It wasn't so much a change in heart as it was the natural and common progression of disappointment which prideful people display. After a prideful person sees that the object of their pride doesn't meet their standard they may disavow that object.

While John loved Jesus unconditionally Peter showed pride in aspects of Jesus' life and ministry as well as loving Him. That pride interfered with his love. Peter was proud of the Teaching, Preaching, Healing and Delivering Messiah as well as even the Dying Messiah but he was not proud of the Humiliated and Suffering Messiah.

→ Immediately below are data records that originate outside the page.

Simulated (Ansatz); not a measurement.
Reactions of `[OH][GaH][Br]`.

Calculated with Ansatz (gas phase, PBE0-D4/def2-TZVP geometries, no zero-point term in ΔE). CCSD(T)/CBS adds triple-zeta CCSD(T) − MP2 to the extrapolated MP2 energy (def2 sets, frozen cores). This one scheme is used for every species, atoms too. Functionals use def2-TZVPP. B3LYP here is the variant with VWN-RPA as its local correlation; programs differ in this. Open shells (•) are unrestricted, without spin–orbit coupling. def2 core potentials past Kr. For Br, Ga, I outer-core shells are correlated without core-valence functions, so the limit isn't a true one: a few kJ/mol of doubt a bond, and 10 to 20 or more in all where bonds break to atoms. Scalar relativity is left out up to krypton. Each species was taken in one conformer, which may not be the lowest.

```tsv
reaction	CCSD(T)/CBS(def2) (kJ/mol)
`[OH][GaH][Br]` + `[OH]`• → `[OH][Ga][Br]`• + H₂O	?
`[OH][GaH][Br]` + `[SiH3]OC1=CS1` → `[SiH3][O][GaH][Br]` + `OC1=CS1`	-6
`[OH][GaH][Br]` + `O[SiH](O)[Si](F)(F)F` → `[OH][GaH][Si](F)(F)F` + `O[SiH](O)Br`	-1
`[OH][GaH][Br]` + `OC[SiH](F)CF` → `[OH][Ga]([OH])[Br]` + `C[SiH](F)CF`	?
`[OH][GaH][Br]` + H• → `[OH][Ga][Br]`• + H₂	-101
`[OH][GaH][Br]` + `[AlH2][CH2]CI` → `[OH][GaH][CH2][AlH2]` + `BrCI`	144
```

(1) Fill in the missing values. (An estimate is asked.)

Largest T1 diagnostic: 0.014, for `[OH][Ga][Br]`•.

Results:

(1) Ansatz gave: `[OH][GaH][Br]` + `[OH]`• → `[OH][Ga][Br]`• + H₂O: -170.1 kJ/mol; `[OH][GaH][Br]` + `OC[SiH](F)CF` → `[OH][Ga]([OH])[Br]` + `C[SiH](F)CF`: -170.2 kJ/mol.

Peter was willing to die immediately for Jesus in his own way with a sword in his hand rather than God's way for him to die years later on a cross of his own (as far as we know). His actions against the representatives of the evil rulers of the people of Israel are not venerable. Its a kind of false fleshy courage based in pride. Can you hear the pride in this statement: "If God wants me to do it I'm doing it my way when I want." It's seen in the contemporary world when people may say things like this: "You're not going to talk bad about or hurt my wife/child/husband/friend." This defensiveness is sometimes healthy but can become unhealthy because punishment is sometimes necessary. The punishment of Christ for us was necessary. Jesus did instruct the disciples to carry a sword but He never authorized them to use it in His defense. His Kingdom isn't of this world and if Peter had been listening he would have known that. Besides Jesus didn't need Peter to attack them. All He had to say was I AM and they would have kept falling over. Peter's pride is also shown in how he rebuked the Lord and he didn't ask questions concerning the Lord's death which Jesus had already announced as unavoidable. Satan desired to sift Peter like wheat and nearly was able to because Peter wasn't willing to suffer in the form of humiliation and abasement rather than death with Jesus.